Jun

Massive In-Place Delete

Shane on June 29th, 2007

My latest debacle loading this massive table has to do with removing duplicates before I try adding a primary key to the table. I had to restart the load process a couple times before I finally settled into a method that worked well. (Running multilpe instances of DTExec on different subsets of the source data, all bulk-loading the same heap.)

I figured that rather than waiting to clean out dups when I created them, that I could simply write some scripts to clean them out afterwards? Right?

That works fine if you’re loading a few million rows, but when you’re talking HUNDREDS OF MILLIONS, you start to hit some walls. My usual method of removing duplicates is to (1) stage a set of distinct rows into a temp table, (2) delete rows from the original table using the temp table for keys, and (3) re-inserting rows from the temp table. Well, I have 50M unique rows with duplicates, and the SELECT DISTINCT trys to sort this set in tempdb, which quickly uses up all my disk space.

I need a way to do in-place deletes. In ORACLE, you can use ROWID to self-join the table and delete the unwanted rows. In SQL Server, I can use a CTE with row_number() but I’m really not sure if this will hit the same wall with tempdb.

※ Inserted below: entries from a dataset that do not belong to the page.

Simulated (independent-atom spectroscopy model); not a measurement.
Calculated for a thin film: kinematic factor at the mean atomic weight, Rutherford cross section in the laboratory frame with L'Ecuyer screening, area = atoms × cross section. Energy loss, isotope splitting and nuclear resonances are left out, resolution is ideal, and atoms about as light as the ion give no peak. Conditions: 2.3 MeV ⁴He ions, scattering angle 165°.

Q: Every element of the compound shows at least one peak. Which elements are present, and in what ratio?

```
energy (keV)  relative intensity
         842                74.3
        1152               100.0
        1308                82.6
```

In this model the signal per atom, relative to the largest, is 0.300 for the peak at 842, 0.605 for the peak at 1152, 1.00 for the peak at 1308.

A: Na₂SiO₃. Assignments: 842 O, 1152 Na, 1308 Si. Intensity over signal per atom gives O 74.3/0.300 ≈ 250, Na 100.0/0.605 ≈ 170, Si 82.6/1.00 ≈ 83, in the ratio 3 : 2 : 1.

The solution I found is this: DELETE TOP(n) FROM tablename

I set-up a cursor to loop through the table and DELETE TOP(n-1) rows for all cases with duplicates. It doesn’t take a lot of tempdb space. We’re in simple recovery, so it won’t generate a lot of logging. I think this is the best solution.

Here are the scripts:

We need some sample data.
select * into #dups from ( select 1 col, 'blah' dat union all select 1 col, 'blah2' dat union all select 1 col, 'blah3' dat union all select 2 col, 'blah' dat union all select 2 col, 'blah2' dat union all select 2 col, 'blah3' dat union all select 2 col, 'blah4' dat union all select 3 col, 'blah' dat union all select 3 col, 'blah2' dat union all select 4 col, 'blah' dat ) a
Here is the meat. We create a cursor with the unique values and counts, and use DELETE TOP (n-1) to run our row-by-row DELETE.
SET NOCOUNT ON
DECLARE @col int, @count int DECLARE cur CURSOR FORWARD_ONLY FAST_FORWARD READ_ONLY FOR SELECT col, count(*) row_count FROM #dups GROUP BY col HAVING count(*) > 1 OPEN cur FETCH NEXT FROM cur INTO @col, @count WHILE @@FETCH_STATUS=0 BEGIN DELETE TOP (@count-1) FROM #dups WHERE col = @col FETCH NEXT FROM cur INTO @col, @count END
CLOSE cur DEALLOCATE cur
And finally, our output data.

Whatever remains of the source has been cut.